GitLab has asked you for the wrong thing. The format of a counter-notification is specified in 17 USC 512(g)(3), which requires, among other things:
A physical or electronic signature of the subscriber.
"The subscriber" in this context refers to the person who originally uploaded the content (i.e. you personally). It has nothing to do with the copyright owner.
However, in the comments, you have indicated that the item in question is the Yuzu emulator. Yuzu has not previously been challenged under section 512 (as an unauthorized copy), but under section 1201 (as a circumvention technology), which is an entirely different provision of copyright law that is not subject to counter-notices (but, confusingly, is sometimes also referred to as "the DMCA" because it was enacted at the same time as section 512). If your clone of Yuzu was removed as a result of a section 1201 claim, GitLab can and probably will ignore any counter-notices.

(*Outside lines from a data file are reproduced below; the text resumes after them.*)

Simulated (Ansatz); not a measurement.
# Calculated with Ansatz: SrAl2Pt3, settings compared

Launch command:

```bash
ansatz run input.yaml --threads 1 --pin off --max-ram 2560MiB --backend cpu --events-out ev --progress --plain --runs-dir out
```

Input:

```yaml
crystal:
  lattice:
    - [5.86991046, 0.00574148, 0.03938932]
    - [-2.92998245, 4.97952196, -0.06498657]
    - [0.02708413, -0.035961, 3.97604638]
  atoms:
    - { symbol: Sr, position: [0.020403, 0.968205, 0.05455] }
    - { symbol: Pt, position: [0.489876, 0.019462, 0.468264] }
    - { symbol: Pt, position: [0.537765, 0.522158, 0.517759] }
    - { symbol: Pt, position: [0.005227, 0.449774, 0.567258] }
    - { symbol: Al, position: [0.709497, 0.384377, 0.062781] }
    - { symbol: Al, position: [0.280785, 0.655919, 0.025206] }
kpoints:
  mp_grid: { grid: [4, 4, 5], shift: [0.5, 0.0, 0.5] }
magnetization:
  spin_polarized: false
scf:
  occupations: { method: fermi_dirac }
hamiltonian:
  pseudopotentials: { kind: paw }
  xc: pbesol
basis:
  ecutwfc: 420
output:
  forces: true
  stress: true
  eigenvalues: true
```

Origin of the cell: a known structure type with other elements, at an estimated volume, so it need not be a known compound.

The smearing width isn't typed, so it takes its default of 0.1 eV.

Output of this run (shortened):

GitLab should have provided you with a copy of the takedown notice, which should clearly identify the basis on which the notice was sent. If it alleges "that the complaining party has a good faith belief that use of the material in the manner complained of is not authorized by the copyright owner, its agent, or the law," then it is a section 512 notice and may be counter-noticed. If it alleges that the repo can circumvent technologies which "effectively control access to a copyrighted work" (or any similar language), then it is a section 1201 notice and may not be counter-noticed.
Finally, please be aware that a section 512 counter-notice requires you to provide personally identifiable information sufficient for the complainant to file a copyright lawsuit against you, and to consent to the jurisdiction of the United States over such a lawsuit. You should be prepared to defend such a lawsuit before you file any counter-notice. It may be wise to consult a copyright attorney who is licensed to practice in the United States before proceeding.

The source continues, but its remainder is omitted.